Metal mining is among the earliest contexts in which large technical systems emerged that had a need for reliable inputs of labor, capital, and materials. However, the behavior of workers and investors was often as unpredictable as the “behavior” of metal-bearing veins in the rock. In my project, I investigate how people in seventeenth and eighteenth-century Saxony—an important and globally-connected mining region in central Europe—responded to this marked uncertainty of the business. Which observations counted as reliable data? How were relevant experiences stored and standardized for later use? Whose expertise was valued, and whose rejected?

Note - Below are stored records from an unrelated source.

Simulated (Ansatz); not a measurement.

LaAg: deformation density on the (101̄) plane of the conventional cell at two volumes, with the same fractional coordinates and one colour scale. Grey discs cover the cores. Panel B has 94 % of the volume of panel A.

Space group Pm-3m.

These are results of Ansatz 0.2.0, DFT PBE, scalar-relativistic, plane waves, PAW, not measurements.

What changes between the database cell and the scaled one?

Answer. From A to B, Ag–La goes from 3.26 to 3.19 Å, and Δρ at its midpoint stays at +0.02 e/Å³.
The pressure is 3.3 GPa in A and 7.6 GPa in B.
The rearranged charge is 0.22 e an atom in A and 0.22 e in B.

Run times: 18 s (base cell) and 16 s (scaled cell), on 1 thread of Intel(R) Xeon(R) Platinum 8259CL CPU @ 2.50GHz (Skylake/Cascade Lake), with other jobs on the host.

The epistemic interaction between the different stakeholders—organized as they were in work teams, companies, scientific societies, and state administrations—was complicated, and rife with tensions. Absentee investors were not always persuaded by the arguments of local administrators that low yields were a sign of promise rather than ruin. Underpaid workers with little loyalty to the mine might have had the best direct knowledge of how hard the rock was or where groundwater pressed in. Academics could be ridiculed as impractical men, yet the need for systematic exploration, based on their knowledge of new, more predictive theories of ore formation, became obvious to many. By comparing and contrasting commercial book-keeping and scientific and administrative “fact-keeping,” this project contributes to a broadening discussion about the ways in which individuals and groups used information technology—paper-based or otherwise—to engage with a complex social and natural environment.

Fig. 2: This piece of galenite, a silver ore common in Saxony, belonged to the collection of the eminent eighteenth-century mineralogist Abraham Gottlob Werner. TU Bergakademie Freiberg, Geowissenschaftliche Sammlungen, Inv.-Nr. 108610. Photography: Susanne Paskoff.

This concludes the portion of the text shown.